Doug McCrae said:
You can. You can drink (and it even causes the screen to blur - realism!), dance and make merry with other players. I remember having a party in the pool in Ironforge after we'd killed some boss or other. Yes I am sad.
It's not carousing until a table gets turned over and some teeth get knocked about.
You can create your own guild.
In WoW, guilds have almost no meaning beyond tabards and organizing raids. One of the two is meaningless, and the other can be done through other game implements.
You can if they're players.
Players are neither villains nor heroes in WoW. Anyway, you can't convince a Horde character to join the Alliance or vice versa. You can't even talk to each other.
You can be the first one on your server to craft a new item. That's pretty cool.
It's cool, but it isn't crafting a unique item or spell.
Have no real lasting effect on the game.
Again, don't mean a thing in WoW.
Auction house. I knew a player who did nothing but crafting and trading, stayed at level 7 the whole game. He said he didn't have time to go questing but he found the economics of the game intriguing.

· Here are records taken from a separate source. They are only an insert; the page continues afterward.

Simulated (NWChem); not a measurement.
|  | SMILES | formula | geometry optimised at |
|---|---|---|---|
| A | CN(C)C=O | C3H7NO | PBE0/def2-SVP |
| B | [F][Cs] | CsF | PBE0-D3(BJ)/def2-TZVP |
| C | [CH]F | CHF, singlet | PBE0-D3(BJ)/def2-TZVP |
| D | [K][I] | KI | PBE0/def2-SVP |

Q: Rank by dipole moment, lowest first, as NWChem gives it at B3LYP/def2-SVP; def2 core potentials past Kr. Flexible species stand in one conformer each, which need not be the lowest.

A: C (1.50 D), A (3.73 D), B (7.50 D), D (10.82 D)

Auction housing isn't being a merchant. Where are your wagons, ships and warehouses?
Leading a guild isn't being a ruler or a lord. It's dealing with who gets which purples on raids.
Mostly true. The game would be better if you could build houses for example. But you can have a big effect on the other players and you could open the gates to Ahn-Qiraj, changing the world.
Opening the gates is the one lasting thing anyone could do so far, but the number necessary mean that it's you and a couple score other people doing it.
In WoW, the individual players are actually very unimportant. It's really a bad game if you want to compare the avenues available to players in an MMO versus a PnP RPG. The only MMO that I know of that even comes close to offering the avenues of playstyle that D&D and other PnP games offer is EVE online. That game takes a very different approach than WoW, however; it places the onus for almost all in game action on the players. Guilds in EVE aren't just groups of players who raid together, they are actual political and economic entities controlling territory and trade routes, allying, warring, and conspiring with and against each other for control of the world and its economy. Of course, if you want to do any of that, you essentially need to join one of the guilds already in play or convince enough people to jump ship to your own guild, so there's no room for lone wolves and PvE only players to effect the world in a meaningful way. You also can't actually leave your pod and walk around the space stations or explore the planets' surfaces, so there's that holding it back as well.